You are viewing a plain text version of this content. The canonical link for it is here.
Posted to users@zeppelin.apache.org by Mark Mikolajczak <ma...@flayranalytics.co.uk> on 2016/11/28 16:26:23 UTC

RDD to Dataframe Error


Hi All,

Hoping you can help:


I have created an RDD from a NOSQL database and I want to convert the RDD to a data frame. I have tried many options but all result in errors.

    val df = sc.couchbaseQuery(test).map(_.value).collect().foreach(println)

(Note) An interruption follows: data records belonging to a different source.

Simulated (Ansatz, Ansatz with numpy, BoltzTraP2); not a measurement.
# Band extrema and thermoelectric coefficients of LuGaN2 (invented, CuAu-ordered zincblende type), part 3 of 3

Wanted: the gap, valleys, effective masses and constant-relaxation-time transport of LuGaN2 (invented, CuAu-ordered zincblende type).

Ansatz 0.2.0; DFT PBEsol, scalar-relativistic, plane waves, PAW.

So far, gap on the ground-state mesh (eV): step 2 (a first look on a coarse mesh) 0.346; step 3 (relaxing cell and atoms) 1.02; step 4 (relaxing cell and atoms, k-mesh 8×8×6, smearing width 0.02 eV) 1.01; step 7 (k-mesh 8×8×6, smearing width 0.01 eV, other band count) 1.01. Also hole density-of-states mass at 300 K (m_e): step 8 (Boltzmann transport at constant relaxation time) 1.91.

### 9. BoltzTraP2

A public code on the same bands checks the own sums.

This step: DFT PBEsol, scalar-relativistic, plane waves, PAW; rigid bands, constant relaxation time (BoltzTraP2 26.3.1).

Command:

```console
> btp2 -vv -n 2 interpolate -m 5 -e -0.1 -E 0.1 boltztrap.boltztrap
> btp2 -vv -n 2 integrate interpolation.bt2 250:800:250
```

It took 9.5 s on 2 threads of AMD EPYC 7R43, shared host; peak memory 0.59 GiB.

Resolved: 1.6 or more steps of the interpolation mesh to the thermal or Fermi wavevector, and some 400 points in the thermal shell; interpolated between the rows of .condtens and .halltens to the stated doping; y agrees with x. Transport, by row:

{"accountStatus":"AccountOpen","custId":"140034"}
{"accountStatus":"AccountOpen","custId":"140385"}
{"accountStatus":"AccountClosed","subId":"10795","custId":"139698","subStatus":"Active"}
{"accountStatus":"AccountClosed","subId":"11364","custId":"140925","subStatus":"Paused"}
{"accountStatus":"AccountOpen","subId":"10413","custId":"138842","subStatus":"Active"}
{"accountStatus":"AccountOpen","subId":"10414","custId":"138842","subStatus":"Active"}
{"accountStatus":"AccountClosed","subId":"11314","custId":"140720","subStatus":"Paused"}
{"accountStatus":"AccountOpen","custId":"139166"}
{"accountStatus":"AccountClosed","subId":"10735","custId":"139558","subStatus":"Paused"}
{"accountStatus":"AccountOpen","custId":"139575"}
df: Unit = ()
I have tried adding .toDF() to the end of my code and also creating a schema and using createDataFrame but receive errors. Whats the best approach to converting the RDD to Dataframe?

import org.apache.spark.sql.types._

// The schema is encoded in a string
val schemaString = "accountStatus subId custId subStatus"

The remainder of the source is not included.